I hold some index funds in my retirement accounts and I also don’t actively trade in these accounts. They currently have a significantly lower return than my other accounts but I plan to keep it that way.

Stocks I don’t own

As you can see, I don’t own the more popular ones such as Tesla, Nvidia, or Apple and my opinion is that you do not need to own these stocks to get a good return.

So why don’t I hold these companies? For Tesla and Nvidia, I just don’t have great insight into their industries. I don’t even drive. There are so many car companies out there and Tesla already has a pretty high valuation. Maybe that’s justified but I can’t evaluate that properly and I can’t rely on the evaluations of other people. Similarly I don’t have enough information to evaluate the competitive environment for Nvidia. Will another company come with a competitive product soon? (Note: a week after I started writing this blog post, AMD actually released one) Different people have different opinions and some random guy on Reddit may make seemingly great arguments for one side or the other either. Don’t make financial decisions based on what a random guy says on reddit.

I also don’t own Apple. Or Microsoft. Or Amazon. I don’t use products from Microsoft so that one’s easy. Microsoft has done exceptionally well but I don’t feel I’ve missed out at all. I’m not a fan of the big tech in general and I think there is a lot of merit in “breaking up the big tech”.

Important Note: do not buy any of the stocks I listed here unless you do your own research first. Buying a stock like Duolingo after it has gone by 200% this year is definitely not a wise move.

Lessons

Don’t listen to that random person online, or offline

You shouldn’t die for other people’s beliefs, no matter how strong those beliefs are. Similarly you shouldn’t lose your hard-earned money just because you know someone who has a strong hard-on for a stock ticker. One can avoid a lot of pain in the stock market just by being less irrational and stupid than others. When I first got started with investing, I made the common mistake of buying stocks that are popular or stocks that are frequently talked about on Reddit. I did very little thinking myself. Some random person on Reddit was talking about a stock that supposedly had a lot of potential and I would buy some — well what if it skyrockets soon? Is it possible to make money that way? Yes, but more often than not, one’d lose money.

Use your first hand knowledge but do your research

As retail investors, we do have some advantages over institutional investors. We’re surrounded by apps, brands, companies and we know some of them better than most other people. I’d say I know Duolingo better than most people. The companies behind these products can be good investing opportunities. I don’t use Snapchat but you may know Snapchat better than most. Are Duolingo and Snapchat worth investing? You’ll have to do some homework to find out. Identifying the companies is just the first step. Are they currently making a profit? How much money are they making? What are their growth prospects? What is their current P/E ratio? You need to answer all that and read up their quarterly financial reports. If you think that’s too much work, just stick to index funds. Really, don’t throw your money away by picking stocks.
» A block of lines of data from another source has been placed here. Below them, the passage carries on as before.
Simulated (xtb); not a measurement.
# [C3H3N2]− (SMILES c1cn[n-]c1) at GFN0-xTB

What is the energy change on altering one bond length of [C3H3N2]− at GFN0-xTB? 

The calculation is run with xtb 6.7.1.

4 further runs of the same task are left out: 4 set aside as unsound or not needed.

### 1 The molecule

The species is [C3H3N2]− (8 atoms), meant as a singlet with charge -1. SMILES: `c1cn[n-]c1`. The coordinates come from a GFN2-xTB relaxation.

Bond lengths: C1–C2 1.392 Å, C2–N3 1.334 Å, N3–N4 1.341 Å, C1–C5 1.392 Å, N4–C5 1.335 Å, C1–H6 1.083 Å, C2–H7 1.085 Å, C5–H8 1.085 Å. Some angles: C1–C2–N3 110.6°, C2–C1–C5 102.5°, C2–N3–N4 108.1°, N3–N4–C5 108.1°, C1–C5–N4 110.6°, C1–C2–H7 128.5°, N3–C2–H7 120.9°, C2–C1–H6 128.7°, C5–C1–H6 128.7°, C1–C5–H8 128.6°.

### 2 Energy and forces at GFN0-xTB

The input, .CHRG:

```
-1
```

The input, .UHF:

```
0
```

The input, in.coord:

We have another important advantage over professional investors thanks to, unironically, our own professions. I work in tech (more narrowly, software) and I believe I have certain advantages when looking at a tech company. Similarly, someone who works in the chips industry would have a better perspective on Nvidia or AMD. Not that I would trust their opinions though.

Buy decent companies at a low point

One of the rare opportunities for us retail investors is that sometimes the market overreacts and causes some companies to drop more than it should. The 70% drop for Netflix and Meta in 2022 is a perfect example. However, not every company is worth buying when it’s down 70%. Maybe it’s actually dying, or maybe it was just overvalued that much. How would you know? The best you can do is research the reason behind the drop and evaluate if it’s an overreaction or not. If you can’t decide, then you should stay put. Even if you’re wrong, it shouldn’t be a big deal, because you shouldn’t risk a large portion of your money into one “play” anyway. Always assume you could be wrong and never throw all your money into a single stock. Diversification is an important concept in investing and it applies even if you’re picking individual stocks. Don’t just pick one.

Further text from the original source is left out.